I provide a brief to the exhibitors for the main UCISA conferences that highlights the current issues for IT services and gives my take on the current HE climate. Here’s this year’s offering for the UCISA15 Conference.
1. Cloud and shared services
Many of the IT Service departments within our universities and colleges are now providing services to their institutions through a blended service delivery model. A number of components of the overall service are now provided through some form of outsourced provision. These include email and storage for both staff and students, office applications and collaboration tools, and the virtual learning environment. The drivers behind the move to cloud solutions are varied but include improving the services offered, improving resilience, and freeing up internal resource from managing commodity services to delivering services aligned with the institutional missions of teaching and research. There has also been recognition that economies of scale can be delivered by collaboration, joint procurement and sharing of services. There have been examples in the past where larger institutions have run applications for smaller neighbours but we have seen more collaboration in recent years. Recent examples include the North East Scotland Shared Date Centre (Winner of the 2013 UCISA Award for Excellence) and the recent collaboration between four London based institutions, two research centres and Jisc to procure a shared data centre.
The move towards cloud services continues and, as institutions look to negotiate contracts with suppliers, some are seeking to establish flexible arrangements which will facilitate sharing and allow the arrangements to be extended to other institutions. Such arrangements will benefit the supplier as they facilitate growth within a single contract, the anchor tenant as they will be able to benefit from greater efficiencies as new tenants come on board, and subsequent partners who will benefit from both lower costs and from much of the procurement activity having already taken place.
2. Student experience and engagement
The increase in competition in the higher education sector has triggered investment in facilities and services across the sector. These have included new and refurbished buildings on campuses providing high quality equipment and access to a wide range of learning resources and facilities, and investment in new technologies to enable access to services from off the campus, including via mobile technologies such as smart phones and tablets. Whilst access to teaching and learning resources are important factors in the student experience, it is equally important to ensure that all interaction with students are efficient, effective and professional. Consequently institutions are investing both in improving all their interactions with the student body and in raising the quality of the face to face services they provide. Continual improvement is now very much the mantra. The increase in student fees in 2012 led to greater student engagement on a number of levels. Students are now involved in many decisions at their institutions. Further a number of institutions have developed student engagement programmes. Such activity includes building relationships with IT suppliers so that they may offer training and development opportunities to the student population, employing students to help deliver IT services and engaging their students to assist (or in some cases, lead) development of applications and services.

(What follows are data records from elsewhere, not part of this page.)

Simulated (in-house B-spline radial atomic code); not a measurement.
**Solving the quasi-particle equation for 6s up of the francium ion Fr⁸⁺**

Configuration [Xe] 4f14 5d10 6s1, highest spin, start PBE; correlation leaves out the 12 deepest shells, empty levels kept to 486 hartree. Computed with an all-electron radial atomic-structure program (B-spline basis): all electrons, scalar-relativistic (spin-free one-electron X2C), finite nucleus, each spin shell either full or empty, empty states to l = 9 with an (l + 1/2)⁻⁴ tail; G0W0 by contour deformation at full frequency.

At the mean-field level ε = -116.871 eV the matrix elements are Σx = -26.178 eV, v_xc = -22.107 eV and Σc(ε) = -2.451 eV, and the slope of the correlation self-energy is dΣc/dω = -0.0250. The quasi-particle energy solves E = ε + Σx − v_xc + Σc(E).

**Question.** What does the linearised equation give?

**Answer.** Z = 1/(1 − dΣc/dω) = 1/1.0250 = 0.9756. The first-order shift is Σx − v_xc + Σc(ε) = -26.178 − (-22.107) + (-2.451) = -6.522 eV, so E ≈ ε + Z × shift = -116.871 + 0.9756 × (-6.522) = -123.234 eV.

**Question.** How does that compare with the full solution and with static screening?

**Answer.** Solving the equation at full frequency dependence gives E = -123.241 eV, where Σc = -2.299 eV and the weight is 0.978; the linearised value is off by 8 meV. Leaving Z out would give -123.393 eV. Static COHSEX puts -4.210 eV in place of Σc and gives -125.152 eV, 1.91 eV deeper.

There are a number of examples of both student engagement and service improvement in the submissions for the 2014 UCISA Award for Excellence. In particular, the winning entry from the University of Edinburgh picks up on a number of these themes – the submission describes how a student developed system to aid course selection was transitioned into a full production service.
3. Support of research
Research is a key activity in all universities but supporting research presents a number of challenges to IT service departments. Part of the challenge is managing seemingly conflicting drivers – there is a desire for open access to research data and outputs but also a need to implement appropriate security measures to protect the institution’s intellectual property. Information security is critical in assessing the risks to information and determining the level of protection that information should receive. This is an issue that UCISA has recognised; we will be launching our Information Security Management Toolkit at the Conference. Institutions are also faced with the challenge of managing the volume of data generated from creation through to its long term storage and archiving. This requires different services and skills to be deployed at the various stages of the research data lifecycle and a coordinated approach to research data management needs to be taken by each institution. The need to transfer data and to link systems to give an overall perspective of research data and information is driving the adoption of standards. However, interoperability of research related systems remains an issue.
Current environment
The 2014 admissions cycle saw the number of applicants placed through UCAS exceed 500,000 for the first time, maintaining the overall upwards trend of participation in higher education. The UCAS end of cycle report notes that almost all applicants received an offer from one of their selected institutions and many received offers from all of their chosen options. This suggests that it is currently a buyers’ market – undergraduate applicants are generally in a position to choose where they wish to study. The situation has also improved with regards to international students with numbers seemingly recovering from the impacts of the poor perception of the Government’s immigration policies abroad. There is, however, no room for complacency. The number of eighteen year olds, the mainstay of undergraduate applications, will decline over the next few years and the higher education sector faces increased competition from apprenticeships. The growth of the higher education sector in India and China may also provide increased competition for international students from Asia. Institutions need to redouble their efforts to attract, and then retain, students from both home and overseas.
There is recognition that the future job market will require different skills than at present and a common belief that the UK is ill prepared for the digital age. This is highlighted in a recent House of Lords report Make or break: the UK’s digital future which is critical of the higher education sector’s response to the need to reskill the workforce and to equip graduates for working in the digital world. Further, the ability to make best use of technology in teaching and research is being inhibited by low skills levels by staff and students alike. The report makes a number of recommendations targeted at the next Government and it remains to be seen whether any initiatives are funded to improve the nation’s digital capabilities. However, given that the period of austerity is likely to continue regardless of the result of the election, it may be that universities and colleges have to tackle the skills shortfall on their own.
The forthcoming election is probably the most open in many years. General elections lead to periods of uncertainty at the best of times but this is being exacerbated by predictions of a hung parliament and the prospect of a second election within the calendar year. It is clear though that the overall unit of resource of funding for students will not increase in real terms and so institutions will need to continue to drive efficiencies and process improvements. This may well lead to further collaboration and more shared services.
In many ways, my conclusion twelve months ago still holds true – the future higher education environment will be characterised by increased competition and as a consequence, institutions will need to be more agile in order to stay ahead of or respond to the competition. IT remains critical to higher education institutions with IT embedded in every aspect of an institution’s operation. This will require a highly skilled IT department which, from the top down, has a good understanding of the institution’s business and aims.